Jeremy Fitzhardinge wrote:
> Avi Kivity wrote:
>>> And the hypercall could result in no Xen-level IPIs at all, so it 
>>> could be very quick by comparison to an IPI-based Linux 
>>> implementation, in which case the flag polling would be particularly 
>>> harsh.
>>
>> Maybe we could bring these optimizations into Linux as well.  The 
>> only thing Xen knows that Linux doesn't is if a vcpu is not 
>> scheduled; all other information is shared.
>
> I don't think there's a guarantee that just because a vcpu isn't 
> running now, it won't need a tlb flush.  If a pcpu does runs vcpu 1 -> 
> idle -> vcpu 1, then there's no need for it to do a tlb flush, but the 
> hypercall can make force a flush when it reschedules vcpu 1 (if the 
> tlb hasn't already been flushed by some other means).

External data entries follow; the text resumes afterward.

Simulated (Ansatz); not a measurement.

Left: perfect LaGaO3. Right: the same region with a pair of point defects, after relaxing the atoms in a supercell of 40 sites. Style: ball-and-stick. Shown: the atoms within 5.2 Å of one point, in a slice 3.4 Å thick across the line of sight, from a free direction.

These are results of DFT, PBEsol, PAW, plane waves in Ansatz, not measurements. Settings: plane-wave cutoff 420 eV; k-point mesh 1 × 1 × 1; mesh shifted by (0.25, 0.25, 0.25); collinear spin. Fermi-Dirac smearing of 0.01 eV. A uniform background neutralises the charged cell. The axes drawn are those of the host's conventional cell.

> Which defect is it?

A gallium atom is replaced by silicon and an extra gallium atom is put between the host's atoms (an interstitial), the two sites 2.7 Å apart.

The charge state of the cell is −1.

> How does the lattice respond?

That's what I assumed you meant.  Also, if a vcpu has a different cr3 
loaded, the flush can be elided.  Looks like Linux does this 
(s/vcpu/process/).

> (I'm not sure to what extent Xen implements this now, but I wouldn't 
> want to over-constrain it.)

Well, kvm does this.


>> The nice thing about local_irq_disable() is that it scales so well.
>
> Right.  But it effectively puts the burden on the tlb-flusher to check 
> the state (implicitly, by trying to send an interrupt).  Putting an 
> explicit poll in gets the same effect, but its pure overhead just to 
> deal with the gup race.

I guess it hopes the flushes are much rarer.  Certainly for threaded 
databases doing O_DIRECT stuff, I'd expect lots of gupfs and no tlb flushes.